A Democratic congressional candidate in Colorado released a campaign ad featuring himself being pepper sprayed in the eyes in a bid to encourage non-lethal self-defense tools in schools to deter gun violence.
Levi Tillemann, who’s trying to woo the voters in the upcoming party’s primary in less than two weeks, criticized President Trump’s suggestion to arm school officials and teachers with guns, claiming pepper spray is a better alternative to stop potential school shooters.
“I’m calling on Congress to stop talking past each other and try something new,” Tilleman says in the video. “Empower schools and teachers with non-lethal self-defense tools, like this can of pepper spray.”
“Empower schools and teachers with non-lethal self-defense tools, like this can of pepper spray.”
“Pepper spray doesn’t cost much and it can be safely stored in a break glass in case of emergency cabinet. But it’s powerful and won’t accidentally kill a kid,” he continued. “Trust me, this will stop anybody in their tracks.”
The Democrat then proceeded to close his eyes and began spraying the pepper spray in his face. He’s later seen trying to wash off his face by dunking his head into water and spraying himself with a hose. “It’s incredibly painful, now I can’t see anything,” he said. “Wow, that’s intense.”
Tillemann, a former Department of Energy official during the presidency of Barack Obama, made gun control the key issue of his campaign, doubling-down on his website that pepper spray should be “be made widely available as quickly as possible” for teachers and school officials to combat potential school shooters.
“The time has come to move beyond apologies and half measures and fight for real solutions to gun violence in our community. Help us win this fight,” he said.
This isn’t the first time Tillemann caught the attention. He secretly recorded Democratic House Minority Whip Steny Hoyer back in December, who urged him to drop out of the primary race to give way to Jason Crow, who was backed by the party’s establishment.

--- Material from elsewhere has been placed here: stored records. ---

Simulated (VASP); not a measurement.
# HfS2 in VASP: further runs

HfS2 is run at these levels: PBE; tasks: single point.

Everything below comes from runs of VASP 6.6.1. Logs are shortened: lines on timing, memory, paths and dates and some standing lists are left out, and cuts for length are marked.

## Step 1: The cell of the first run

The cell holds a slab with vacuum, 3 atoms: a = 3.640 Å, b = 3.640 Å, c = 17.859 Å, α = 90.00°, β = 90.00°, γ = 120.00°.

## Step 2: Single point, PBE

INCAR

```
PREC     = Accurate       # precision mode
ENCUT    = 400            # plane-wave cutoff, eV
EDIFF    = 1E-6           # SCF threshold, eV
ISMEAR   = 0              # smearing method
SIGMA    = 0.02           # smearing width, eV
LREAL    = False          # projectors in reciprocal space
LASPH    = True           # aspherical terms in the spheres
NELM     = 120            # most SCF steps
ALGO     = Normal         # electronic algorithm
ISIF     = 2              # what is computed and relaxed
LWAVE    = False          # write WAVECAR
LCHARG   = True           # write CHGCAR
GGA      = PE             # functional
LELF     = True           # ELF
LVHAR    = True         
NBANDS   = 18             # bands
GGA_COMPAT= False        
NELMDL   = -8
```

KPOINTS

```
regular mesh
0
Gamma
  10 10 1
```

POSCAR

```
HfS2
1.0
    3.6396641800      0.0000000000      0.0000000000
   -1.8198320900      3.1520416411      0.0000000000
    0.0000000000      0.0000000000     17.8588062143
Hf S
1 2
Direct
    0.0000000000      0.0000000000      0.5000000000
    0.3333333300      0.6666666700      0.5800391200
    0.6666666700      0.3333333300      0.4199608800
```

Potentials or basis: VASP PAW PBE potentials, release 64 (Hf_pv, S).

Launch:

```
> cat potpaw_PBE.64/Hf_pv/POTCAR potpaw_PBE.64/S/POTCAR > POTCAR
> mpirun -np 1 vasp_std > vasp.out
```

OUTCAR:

“Yeah, I’m for Crow,” Hoyer was reportedly recorded saying at the December meeting in a Denver hotel. “I am for Crow because a judgment was made very early on. I didn’t participate in the decision.”
He added: “But it was clear that it was our policy and our hope that, early on, try to come to an agreement on a candidate that we thought could win the general, and to give that candidate all the help we could give them.”
Tillemann’s stunt is unlikely to earn him the party’s nomination as Crow remains the leading candidate in the primary race.